Black Immigrant Daily News
Surveillance cameras around the Queen’s Park Savannah in Port of Spain. – ANGELO MARCELLE
A multi-million-dollar security camera network aimed at giving police and other national security agencies the ability to monitor activities in cities, towns and highways has been found to be riddled with technical problems, producing footage that is is reportedly “blurred, dirty, obstructed, unclear and unstable.”
The claim was made as the government mounts a defence to a payment of almost $1 billion that state-owned Telecommunications Services of TT (TSTT) is seeking for operating 1,673 cameras and ancillary supporting services, including command centre and data storage sites.
The dispute over the payment has been referred to be settled before an arbitrator.
Meanwhile, the government has signalled its intention to invest millions more to expand the security camera network to 5,000, giving authorities more eyes in the sky.

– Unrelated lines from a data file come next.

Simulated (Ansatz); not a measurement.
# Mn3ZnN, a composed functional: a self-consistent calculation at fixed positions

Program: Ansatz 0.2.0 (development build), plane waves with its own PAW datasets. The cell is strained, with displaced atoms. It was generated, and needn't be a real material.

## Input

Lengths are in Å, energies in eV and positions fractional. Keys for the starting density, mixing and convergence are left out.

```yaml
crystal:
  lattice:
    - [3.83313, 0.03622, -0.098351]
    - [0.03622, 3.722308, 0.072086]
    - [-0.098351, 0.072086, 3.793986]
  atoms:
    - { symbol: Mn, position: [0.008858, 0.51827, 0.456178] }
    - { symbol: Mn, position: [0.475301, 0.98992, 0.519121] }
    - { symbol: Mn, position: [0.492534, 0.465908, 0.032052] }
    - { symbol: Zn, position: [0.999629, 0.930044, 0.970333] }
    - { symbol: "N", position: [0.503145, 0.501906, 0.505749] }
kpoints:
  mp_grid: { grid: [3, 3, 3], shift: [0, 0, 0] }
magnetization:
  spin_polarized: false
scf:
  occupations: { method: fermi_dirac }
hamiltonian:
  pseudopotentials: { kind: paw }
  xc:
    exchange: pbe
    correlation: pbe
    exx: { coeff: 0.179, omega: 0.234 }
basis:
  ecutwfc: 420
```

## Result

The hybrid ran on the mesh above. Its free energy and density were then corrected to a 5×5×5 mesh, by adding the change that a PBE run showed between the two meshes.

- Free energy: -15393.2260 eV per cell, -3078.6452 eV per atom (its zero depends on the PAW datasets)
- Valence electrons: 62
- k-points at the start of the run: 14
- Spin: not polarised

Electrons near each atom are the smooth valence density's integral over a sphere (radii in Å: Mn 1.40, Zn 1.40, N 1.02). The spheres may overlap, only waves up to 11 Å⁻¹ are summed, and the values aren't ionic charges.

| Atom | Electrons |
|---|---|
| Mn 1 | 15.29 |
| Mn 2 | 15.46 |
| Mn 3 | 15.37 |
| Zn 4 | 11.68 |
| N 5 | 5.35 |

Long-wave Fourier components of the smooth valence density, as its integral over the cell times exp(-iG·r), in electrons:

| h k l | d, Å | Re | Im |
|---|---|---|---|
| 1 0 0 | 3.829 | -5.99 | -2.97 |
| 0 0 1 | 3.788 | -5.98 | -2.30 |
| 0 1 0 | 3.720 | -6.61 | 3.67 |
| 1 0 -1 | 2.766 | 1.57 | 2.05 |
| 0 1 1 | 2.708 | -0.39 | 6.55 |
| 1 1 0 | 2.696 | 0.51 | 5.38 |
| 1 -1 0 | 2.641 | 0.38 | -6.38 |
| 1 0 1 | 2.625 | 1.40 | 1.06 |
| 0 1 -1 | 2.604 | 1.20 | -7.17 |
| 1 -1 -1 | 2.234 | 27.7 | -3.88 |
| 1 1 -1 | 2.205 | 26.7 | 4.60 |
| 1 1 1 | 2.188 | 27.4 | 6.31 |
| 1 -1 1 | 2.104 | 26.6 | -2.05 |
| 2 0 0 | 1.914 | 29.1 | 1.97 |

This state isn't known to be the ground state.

In addition to the poor video quality, the state claims some of the cameras were unconnected, improperly positioned, non-functional and damaged. For a period in June 2020, almost half the cameras in Tobago were out of action, it claims. It also says the zooming and panning functions to track vehicles was deemed to be too slow and retrieving footage was slow.
TSTT is being represented by Martin Daly, SC, Christopher Sieuchand and Sonnel David-Longe. The state has retained Terrence Bharath and Tamara Toolsie, assisted by state attorney Kezia Redhead and Rachel Weekes Wright.
In early November, the Prime Minister said after meeting with police commanders, the government had already invested $80 million in 1,500 cameras and intended to double that figure to give police more tools to be able to track and capture criminals.
In September 2020, Dr Rowley referred to the debt to TSTT, saying the company had overcharged taxpayers by $300 million for providing security camera services.
Documents filed on July 18, before the arbitrator, retired Caribbean Court of Justice judge Rolston Nelson, sets out TSTT’s claim for $751, 870, 421, with varying rates of interest between April 2017 and October 2019, as well the government’s defence rejecting the figure.
The government has a 51 per cent shareholding in TSTT, and 49 per cent is owned by Cable and Wireless, a foreign company.
TSTT’s contends that between July 1, 2013 and June 30, 2017, it engaged in a contractual agreement with the government to provide managed video surveillance services for the state by installing 873 cameras and four control rooms, at a cost of $481,896,000, VAT inclusive.
The company claims a letter of intent from the permanent secretary of the National Security Ministry confirmed the state’s intention to expand the network with an additional 800 cameras, at a cost of $414 million, VAT inclusive, taking the end date of the contract to January 11, 2021.
TSTT said it billed by government $21 million monthly and was paid part of its debt, with an outstanding sum of almost $752 million.
But in its December 5 response, the state claims it has already paid the debt in full, and TSTT has failed to support its claim for any more money.
It refers to an initial four-year agreement on April 1, 2009 for 373 cameras, three command centres, data storage facilities and other supporting infrastructure at a cost of $4.2 million, which was expanded to include 500 more cameras in 2013. The state claims it agreed to pay almost $10 million monthly.
The state disputes any formal contract between July 1, 2003 and January 11, 2021. It accepts a contract to provide 873 cameras between July 1, 2013 and June 30, 2017, and an intention to agree on the provision of 800 more for a three-year period starting in 2015.
The state claims although four years had elapsed since the first cameras were installed, TSTT did not upgrade the 500 additional cameras, and described the models selected as “outmoded by the year 2017.”
The state admits that TSTT continued to provide video surveillance services beyond June 2017, with a total of 1,673 cameras, some of which were then eight years old and with dated technology, and submitted invoices of $21 million monthly.
In the absence of a contract, the state says TSTT is only entitled to be paid “a reasonable sum” for its services, which it estimates as not exceeding $4 million a month.
The state based its estimate on factors including the age of the CCTV network provided by TSTT; the comparative market rates for data transportation and fibre connectivity for each of the 1,673 cameras; and the average cost of the cameras provided by TSTT.
The state is also relying on commitments made by TSTT’s general manager Ian Galt to waive the company’s claims for compensation between October 2019 and September 2020 ($252 million) during negotiations for a new eight-month contract in 2020. This included video surveillance from the 1,673 cameras and an additional 132 cameras owned by the state, at a cost of $60 million, which included a mobilisation fee of $28 million and $4 million monthly.
In July 2020, the state tried to settle its debt with a payment of $200 million, but TSTT did not respond to the offer.